CLRS Solutions | Exercise 5.3-6 | Probabilistic Analysis and Randomized Algorithms

Explain how to implement the algorithm $\textsc{Permute-By-Sorting}$ to handle the case in which two or more priorities are identical. That is, your algorithm should produce a uniform random permutation, even if two or more priorities are identical.

When two or more priorities are identical, we need a tie-breaking mechanism to ensure the relative order of tied elements is also randomized. Without this, elements with the same priority would maintain their original relative order, introducing bias.

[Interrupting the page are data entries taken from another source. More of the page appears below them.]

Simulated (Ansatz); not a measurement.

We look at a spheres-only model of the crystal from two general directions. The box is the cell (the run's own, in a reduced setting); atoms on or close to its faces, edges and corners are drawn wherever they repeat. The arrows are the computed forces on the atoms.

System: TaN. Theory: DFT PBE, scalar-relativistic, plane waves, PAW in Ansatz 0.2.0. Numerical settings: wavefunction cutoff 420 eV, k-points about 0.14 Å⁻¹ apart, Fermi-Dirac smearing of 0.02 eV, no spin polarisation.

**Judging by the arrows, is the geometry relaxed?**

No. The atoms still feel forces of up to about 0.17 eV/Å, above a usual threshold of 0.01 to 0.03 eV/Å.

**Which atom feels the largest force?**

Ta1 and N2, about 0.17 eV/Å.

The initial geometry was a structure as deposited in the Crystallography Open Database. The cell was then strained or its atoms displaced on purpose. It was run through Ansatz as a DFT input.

The key insight is to create a composite key for sorting that combines the random priority with the original index. When priorities are equal, we break ties using a secondary randomized criterion.

Method 1: Two-Level Priority

Assign each element two values:

Primary priority: Random value from $[1, n^3]$
Secondary priority: Random value from $[1, n^3]$ (or even $[1, n^2]$)

Sort by the primary priority first, then by the secondary priority for ties.

$$\textsc{Permute-By-Sorting}'(A)$$$$\begin{aligned} 1& \quad n\,=\,A.length \\ 2& \quad \text{let}\,P[1..n]\,\text{be}\,a\,\text{new}\,\text{array} \\ 3& \quad \text{let}\,Q[1..n]\,\text{be}\,a\,\text{new}\,\text{array} \\ 4& \quad \textbf{for }\,i\,=\,1\textbf{ to }\,n \\ 5& \quad \qquad P[i]\,=\,\textsc{Random}(1, \, n³) \\ 6& \quad \qquad Q[i]\,=\,\textsc{Random}(1, \, n³) \\ 7& \quad \\ 8& \quad \textbf{/\!/} \text{ Lexicographic}\,\text{ sort}\, \\ 9& \quad \text{sort}\,A\,\text{using}\,(P[i], \, Q[i])\,\text{as}\,\text{keys} \\ 10& \quad \textbf{return }\,A \\ \end{aligned}$$

In the sort, elements are compared first by $P$[$i$]. If $P$[$i$] = $P$[$j$], then we compare $Q$[$i$] and $Q$[$j$].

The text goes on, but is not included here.